Fantasy games and Novels that imbue a sense of wondrous realism,  just can't work in real life.

That's what makes it Fantasy! Fiction. Stories in which we immerse ourselves without suffering the harsh realities of war.

Skyrim Sabre Cat

I played Skyrim for about 3 years, being the only game I played during that time. After around 500 hours game play, I'd became powerful to the point of tedium. I would casually take down a dragon within a few seconds, using a multitude of weapons in which I'd ample training.
I'd finished the main storyline, left roaming the wilderness hunting foxes with no intention of contributing to the land grabbing war between Jarls.

I played Skyrim right up until a few weeks ago when I received The Witcher 3 for my birthday.
I immediately selected the second hardest difficulty as I longed for a new challenge. I subsequently died 32 times in the first few hours of play. Perfect!

The Witcher 3 is so well developed its rekindled my imagination , and re-inspired the idea of a real life RPG, which brings with it all the impossible real life limitations. Damn it!

The Witcher 3

So I pose this question. What CAN be done?

In Skyrim, certain skills can be obtained and increased like Smithing weapons and armour, learn archery and swordplay both single handed and two handed weapons. Hunt animals for food and skins for leather. In the Witcher, Geralts fighting style, such as his jump spin attacks for example, are very similar to kung fu fighting styles. In both games your character can ride various horses, even compete in horse races. All of these things improve with experience. The more you do, the more you learn, the better you get. Just like in real life. Now we are onto something.

There are many real things that can be achieved all of which I have little to no experience at all.

So here in lies the challenge .

I have never fired an arrow from a bow. I have never smithed a sword or built armour. I have very little training with swords and weapons. I've never hunted animals with traditional weapons for food and fur, and so forth.

I've never ridden a horse into the wilderness wearing the armour I built, with the weapons I smithed, to hunt animals for food and skins and returned to cook the meat, to tan leather for use in building improved weapons and armour.

All of these things I would like to experience.

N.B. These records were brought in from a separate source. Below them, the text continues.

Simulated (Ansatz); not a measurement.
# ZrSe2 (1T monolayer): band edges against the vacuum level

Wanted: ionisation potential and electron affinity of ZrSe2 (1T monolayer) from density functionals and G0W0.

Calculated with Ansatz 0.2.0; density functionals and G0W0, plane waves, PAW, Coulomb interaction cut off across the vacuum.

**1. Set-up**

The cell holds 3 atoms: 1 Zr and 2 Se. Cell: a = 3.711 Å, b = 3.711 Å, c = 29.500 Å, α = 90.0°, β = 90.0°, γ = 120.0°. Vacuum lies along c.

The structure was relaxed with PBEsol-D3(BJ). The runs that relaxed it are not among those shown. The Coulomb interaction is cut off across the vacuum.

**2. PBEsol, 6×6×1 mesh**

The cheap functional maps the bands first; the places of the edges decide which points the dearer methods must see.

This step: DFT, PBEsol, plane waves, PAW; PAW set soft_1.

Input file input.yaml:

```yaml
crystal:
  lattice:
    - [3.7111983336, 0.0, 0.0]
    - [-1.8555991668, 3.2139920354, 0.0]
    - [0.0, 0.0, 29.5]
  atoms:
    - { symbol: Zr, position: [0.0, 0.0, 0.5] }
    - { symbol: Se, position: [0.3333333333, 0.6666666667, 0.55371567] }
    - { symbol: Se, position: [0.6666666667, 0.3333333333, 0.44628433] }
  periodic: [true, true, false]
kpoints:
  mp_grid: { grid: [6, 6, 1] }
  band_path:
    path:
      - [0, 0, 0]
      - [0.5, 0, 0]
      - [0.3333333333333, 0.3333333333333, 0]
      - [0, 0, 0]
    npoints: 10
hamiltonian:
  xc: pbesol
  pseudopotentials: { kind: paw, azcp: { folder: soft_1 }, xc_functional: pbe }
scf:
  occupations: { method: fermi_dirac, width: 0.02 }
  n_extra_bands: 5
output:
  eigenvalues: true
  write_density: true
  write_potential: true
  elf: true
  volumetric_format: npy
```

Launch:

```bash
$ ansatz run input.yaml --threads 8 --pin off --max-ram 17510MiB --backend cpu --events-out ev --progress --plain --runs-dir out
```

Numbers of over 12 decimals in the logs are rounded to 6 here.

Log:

Over the next few years I will need study books about blacksmithing, leather craft, meet with knife makers and join the local archery club. Learn sword play from a fencing master and continue my training in Shaolin Kung Fu. Converse with Cosplayers and medievil reenactment groups and maybe even learn a bit about our real history in which the fantasy worlds are often based upon.

All progress will be documented here at The Temple of the Arcane Arts as my experience points increase with every achievement.

Thus turning my reality into an real life RPG.